Senate Majority Conference Leader John Sampson, D-Brooklyn, suggested that the state could generate $500 million by refunding its $4.55 billion of bonds backed by the national tobacco settlement, but Paterson said the idea was a “non-starter” and that it wouldn’t generate that kind of savings.
Paterson has sounded the alarm over threats to the state’s ratings for much of the year, but they have remained stable.
Standard & Poor’s rates New York’s general obligation debt AA with a stable outlook and its personal income tax credit AAA.
“The reason why the rating is AA and stable is because they’ve been actively managing the budget shortfalls throughout this recessionary period,” said analyst Robin Prunty.
Fitch Ratings rates the state’s GO and PIT credit AA-minus. Moody’s Investors Service rates the state Aa3 and does not rate recent PIT issues.
Falling revenues, primarily from the personal income taxes, have created the current-year gap. The state is heavily dependent on Wall Street, from which it gets 20% of its tax revenue. Wall Street bonuses fell to $18.4 billion in 2008 from $32.9 billion in 2007, according to the state comptroller’s office.

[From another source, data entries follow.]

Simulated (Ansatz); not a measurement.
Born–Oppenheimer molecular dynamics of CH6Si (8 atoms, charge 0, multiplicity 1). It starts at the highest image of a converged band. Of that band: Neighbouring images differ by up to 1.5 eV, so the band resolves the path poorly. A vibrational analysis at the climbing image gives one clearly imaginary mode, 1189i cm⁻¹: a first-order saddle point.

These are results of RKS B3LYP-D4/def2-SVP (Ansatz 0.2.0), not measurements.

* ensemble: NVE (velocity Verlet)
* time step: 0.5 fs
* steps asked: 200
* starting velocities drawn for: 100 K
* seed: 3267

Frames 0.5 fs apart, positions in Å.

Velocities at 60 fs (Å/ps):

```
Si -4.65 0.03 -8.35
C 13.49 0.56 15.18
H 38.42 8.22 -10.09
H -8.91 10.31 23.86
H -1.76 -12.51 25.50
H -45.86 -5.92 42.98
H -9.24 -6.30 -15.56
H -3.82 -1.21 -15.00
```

Bonuses at financial services firms are expected to be up 35% to 40% in 2009, according to Alan Johnson, managing director of Johnson Associates Inc., a compensation consulting firm. While good news for the state, the increases are coming from a base that fell sharply last year, and compensation isn’t all in cash.
“Due to practices and mandates of regulators, more of this compensation is being deferred,” Johnson said. “So from a state tax perspective, you don’t get that tax money — not this year, but probably years in the future.”